In this walk through we will create some data in a Google Sheet, import it into a collection we’ve created. Modify it and send it back to our Google Sheet. As part of the procees we will need to authorize our dataset tool and setup access.
Setup our local collection. Create a new dataset collection named “ZBS-Character-List.ds”
dataset init zbs-cast-list.ds
Download zbs-cast-list.csv. We will use this when we create our Google Sheet for this walk through.
Open your browser and create a new Google Sheet by going to https://sheets.google.com. You can pick the “Blank” sheet from the template gallery under “Start a new spreadsheet”. This should you a new untitled spreadsheet. Set the title to something meaninful, I’m going to set my title to “zbs-cast-list”.
In Google Sheets go to the file menu and select “import”. Select the “upload” tab, find zbs-cast-list.csv and “open” it. You should then see an “Import file” dialog, select “Replace current sheet” then press “Import Data” button at the bottom of the box.
You should wind up with a spreadsheet that starts out something like this –
id,name,title,year
1,Jack Flanders,The Fourth Tower of Inverness,1972
2,Little Freida,The Fourth Tower of Inverness,1972
3,Dr. Mazoola,The Fourth Tower of Inverness,1972
4,The Madonna Vampyra,The Fourth Tower of Inverness,1972
5,Chief Wampum,The Fourth Tower of Inverness,1972
6,Old Far-Seeing Art,The Fourth Tower of Inverness,1972
7,Lord Henry Jowls,The Fourth Tower of Inverness,1972
8,Meanie Eenie,The Fourth Tower of Inverness,1972
9,Lady Sarah Jowls,The Fourth Tower of Inverness,1972
...
You sheet should have four columns A to D (id, name, title, year) and 195 rows with id ranging from 1 to 194 in column 1. You can describe the range of your sheet as A1:D195 (A 1 through D 195). We’re going to use this range when importing and exporting.
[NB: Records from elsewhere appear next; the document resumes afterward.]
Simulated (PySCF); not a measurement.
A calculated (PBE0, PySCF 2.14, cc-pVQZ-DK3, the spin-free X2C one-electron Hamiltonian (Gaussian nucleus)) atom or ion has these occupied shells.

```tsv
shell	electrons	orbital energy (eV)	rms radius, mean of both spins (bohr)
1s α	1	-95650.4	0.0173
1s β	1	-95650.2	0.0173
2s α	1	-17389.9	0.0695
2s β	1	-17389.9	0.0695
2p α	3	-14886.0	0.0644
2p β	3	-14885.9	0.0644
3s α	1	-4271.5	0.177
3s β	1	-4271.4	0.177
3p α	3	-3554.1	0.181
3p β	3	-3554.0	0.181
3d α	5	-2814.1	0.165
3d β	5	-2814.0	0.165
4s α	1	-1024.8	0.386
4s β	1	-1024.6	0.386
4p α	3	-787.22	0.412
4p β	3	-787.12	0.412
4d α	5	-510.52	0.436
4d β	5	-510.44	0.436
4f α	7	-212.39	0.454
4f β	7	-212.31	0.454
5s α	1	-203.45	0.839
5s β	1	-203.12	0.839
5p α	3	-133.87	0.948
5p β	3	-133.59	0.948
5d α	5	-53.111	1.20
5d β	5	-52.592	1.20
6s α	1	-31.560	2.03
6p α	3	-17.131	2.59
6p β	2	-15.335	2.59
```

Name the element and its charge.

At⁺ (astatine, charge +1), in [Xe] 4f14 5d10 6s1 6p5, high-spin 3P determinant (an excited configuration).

Look at the URL for your Google Sheet. It’ll be similar to mine
https://docs.google.com/spreadsheets/d/1Rf-fbGg9OPWnDsWng9oyQmMIWzMqx717uuKeBlzDaCc/edit#gid=0
^^^^^^^^^^^^^^^^^^^^^^^^^^^^^^^^^^^^^^^^^^^^
Notice the part of the URL between “/d/” and “/edit”. For my sheet it is “1Rf-fbGg9OPWnDsWng9oyQmMIWzMqx717uuKeBlzDaCc”. This is the sheet ID. It is unique to my spreadsheet so yours will be different. We are going to need that number later.
Look at the bottom of the Google Sheet window. You’ll see the tab for your sheet. By default this is named “Sheet1”. You’ll also need to know this name.
This is the hardest part of the process. Google sometimes updates this procedure. These are the steps I took on 05/29/2018. You might have to make adjustments in the future.
We need to get some credentials and authorization keys to access your Google Sheet before we can import it into our dataset collection. If you have not done this previously go to https://developers.google.com/sheets/api/quickstart/go. Our goal is to complete “Step 1”. As of today, 05/29/2007, the instructions are a touch confusing. In the letter “a” section you click “this wizard” link. This should open a new window/tab in your browser. We’ll be referring back to “Step 1” page for letters “b” to “h”.
The instructions under “Step 1” letter “a” say to continue to “Go to credentials” but it isn’t visible on the page. You need to click on the page’s pull out menu (the three horizontal lines in the upper right of the page, sometimes referred to as a “hamburger” menu).
Click the menu. Then click “APIs & Services”.
Now click the key symbol
and you can follow the instructions starting at letter “c” and continuing through “h”.
Once your “client_secret.json” file is generated and downloaded to your working directory you need to trigger authorization for dataset. To do so we type in for importing our spreadsheet into our local collection. The first time we do this a link (URL) will be displayed. Copy that link into your web browser. You will goto a page that allows you to “authorize” the application. Follow the instructions.
NOTE: The "client_secret.json" file and OAuth authorization is required for data to access your
Google Sheet. The OAuth authorization process uses the "client_secret.json" file to
get a token to use on subsequent access by _dataset_. This OAuth token is
usually stored in your `$HOME/.credentials` directory as sheets.googleapis.com-dataset.json.
If this file doesn't exist then the first time you run the _dataset_ command with a GSheet option
it'll prompt you to use your web browser to authorize _dataset_ to access your Google spreadsheet.
The command that will trigger the authorization process the first time is also the command we will eventually use to import our data. Replace SHEET_ID with the number we see in the URL and SHEET_NAME with the name of the spreadsheet. Our CELL_RANGE will be “A1:D195” and our COL_NP_FOR_ID will be 1
dataset zbs-cast-lis.ds import-gsheet SHEET_ID SHEET_NAME CELL_RANGE COL_NO_FOR_ID
For my URL, SHEET_ID, SHEET_NAME, CELL_RANGE and COL_NO_FOR_ID looked like
dataset zbs-cast-lis.ds import-gsheet "1Rf-fbGg9OPWnDsWng9oyQmMIWzMqx717uuKeBlzDaCc" "Sheet1" "A1:D192" 1
Yours will have a different SHEET_ID.
After your authorize the sheet access via your web browser then next time you run the command you’ll see data imported into zbs-cast-list.ds. You can count the keys to see what was imported.
dataset zbs-cast-list.ds count
You are now ready to modify and update your local collection.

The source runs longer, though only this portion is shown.